In this workshop, participants are introduced to:
Art-based community planning and design processes that bring maximum creativity to a community’s future.
Civic engagement that is exciting, fun, inclusive, and powerfully generative, regardless of a community’s challenges and opportunities.Ways to align leadership with a culture of possibility that responds to community aims, values, opportunities, and circumstances.
Reframing The Arts
An Interactive Workshop
For too long, advocates have been trying (and failing) to justify art’s public purpose with weak secondary effects: art boosts tax revenues through the economic multiplier effect, playing in the school orchestra raises students’ test scores, and so on. The net result is a 30-year decline in arts allocations; for instance, the NEA has lost nearly half the real value of its budget since Ronald Reagan took office. These advocacy strategies are too confining and too narrowly conceived to excite public support. A fresh approach is needed.
As cognitive science has been demonstrating, decisions about social issues are based on reasoning that includes emotions, metaphors, stories and other kinds of information, and often these factors matter more than numeric data. Advocates need to connect to resonant emotional themes and images that can really engage people. This workshop expands thinking, creating new containers that are big and strong enough to convey the real and awesome power of human creative expression. Reframing and renewal have to be grounded in exploring the way people actually think about art’s public purpose, and the larger context in which their thinking unfolds. With that grounding, participants try out different ways of seeing, releasing outworn ideas and searching together for new solutions that shine.
Ethics and Values of Participatory Arts Practice
An Interactive Workshop
As more and more artists get involved in the exciting field of community cultural development, they encounter the unique ethical challenges of participatory arts practice (community arts, social practice, whatever you call it). How is it possible to balance the commitment to a funder or sponsoring organization with commitments to community participants? Is the community artist’s role to channel others’ creativity without intruding, or should the artist’s own aesthetics, values, and priorities be part of the mix? How do you handle censorship, conflict, disruption?

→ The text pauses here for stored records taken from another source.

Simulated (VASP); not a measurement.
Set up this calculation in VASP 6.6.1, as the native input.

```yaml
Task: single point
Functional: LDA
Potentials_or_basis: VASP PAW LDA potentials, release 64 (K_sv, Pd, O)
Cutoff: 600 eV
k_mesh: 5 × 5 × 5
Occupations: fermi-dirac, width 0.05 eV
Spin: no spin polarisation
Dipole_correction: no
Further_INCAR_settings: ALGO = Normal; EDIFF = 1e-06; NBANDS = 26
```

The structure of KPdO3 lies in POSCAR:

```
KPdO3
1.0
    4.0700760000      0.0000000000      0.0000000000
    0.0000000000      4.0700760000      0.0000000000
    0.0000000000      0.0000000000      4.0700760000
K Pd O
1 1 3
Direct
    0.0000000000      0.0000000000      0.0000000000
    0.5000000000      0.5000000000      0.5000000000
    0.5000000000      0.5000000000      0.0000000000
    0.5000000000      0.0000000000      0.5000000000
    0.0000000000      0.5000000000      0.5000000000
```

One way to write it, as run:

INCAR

Through this workshop, participants discover their own values and ethical commitments, equipping themselves to anticipate and head off conflicts, and finding mutual, respectful solutions when they do arise. Arlene’s advice is based on decades of experience with practitioners and their real-world challenges.
Cultural Recovery
A Talk Topic
Around the world, societies grapple with the challenges of recovering from economic crisis. Most interventions focus on banking and investment, jobs in physical infrastructure and the like. But in truth, sustainable recovery demands cultural recovery: supporting artists and creative organizers in helping communities discover and nourish the sources of their resilience; develop social imagination, learning to see themselves as part of a sustainable future; and draw on personal and social creativity for their own and their communities’ well-being. Arlene’s forward-looking talks and writings on cultural recovery have already helped to stimulate a vibrant national conversation on the need to put artists to work in national recovery. What is needed and why? How could it be accomplished? What could you do to make it happen?
The Art of Community Cultural Development
A Talk Topic
For decades, artists have worked for pluralism, participation and democracy in community cultural life, offering their gifts to support a community’s emancipation. Using theater, oral history, visual arts, film, music, dance and digital media, community members are helped to tell their own stories, preserving legacies and making their case to the wider world. Drawing on examples from her book New Creative Community: The Art of Cultural Development, Arlene portrays the history, influences, methods, ethics and current conditions of this burgeoning field.
Everything You Wanted to Know About Cultural Policy
A Talk Topic
Widely known as an expert in cultural policy, Arlene offers an uniquely incisive, commonsense take on the development of American cultural policy, placing it in the context of international policy thinking and action. She never fails to inspire, ignite, and enable listeners to understand this fascinating, complex policy arena.
Community, Culture and Globalization
A Talk Topic
The processes of globalization are dynamic and differential, at once creating transnational markets and endangering traditional cultures. Around the world, community artists use creative expression to help threatened communities stand for cultural rights and self-determination. Drawing on examples from the Rockefeller Foundation study she co-authored, Arlene demonstrates how, in the new global reality, art can be a matter of life and death.
Leading With Your Best Self
An Interactive Workshop
To lead others with heart and integrity, we must first learn to lead ourselves. People who work in the arts know a great deal about the power of imagination and creativity, about how much these powers are needed for social healing and growth. They are also needed to develop remarkable individual leadership: reconnecting to our deepest imaginative and creative energies transforms competent leadership into brilliance. Participants in this workshop re-encounter their best selves in aid of understanding how to lead with courage, heart, and beauty.
Refreshing Your Vision
An Interactive Workshop
Arts activists sometimes get advocacy fatigue: how to summon the energy to make the case one more time to people who don’t seem to be listening? This workshop offers fresh, new ways to look at your work, energizing your creativity and sense of mission.
Toward Integral Organizations
A Talk Topic
When people want to change the world, they form organizations, pledging allegiance to a slew of honorable values: inclusion, participation, empowerment, diversity, transparency and free expression, among others. But all too often, the challenge of translating these values into practice is too much to bear. People end up feeling demoralized, mired in unproductive process rather than where they’d hoped to be, navigating their way to solid accomplishment. In decades of providing advice and counsel to organizations, Arlene has learned how structure sustains organization: like the elements of an ecological system or the parts of a body, organizations need principles that govern communication, cooperation and power-sharing. Learn how to focus and conserve energy, increasing effectiveness by shaping integral organizations.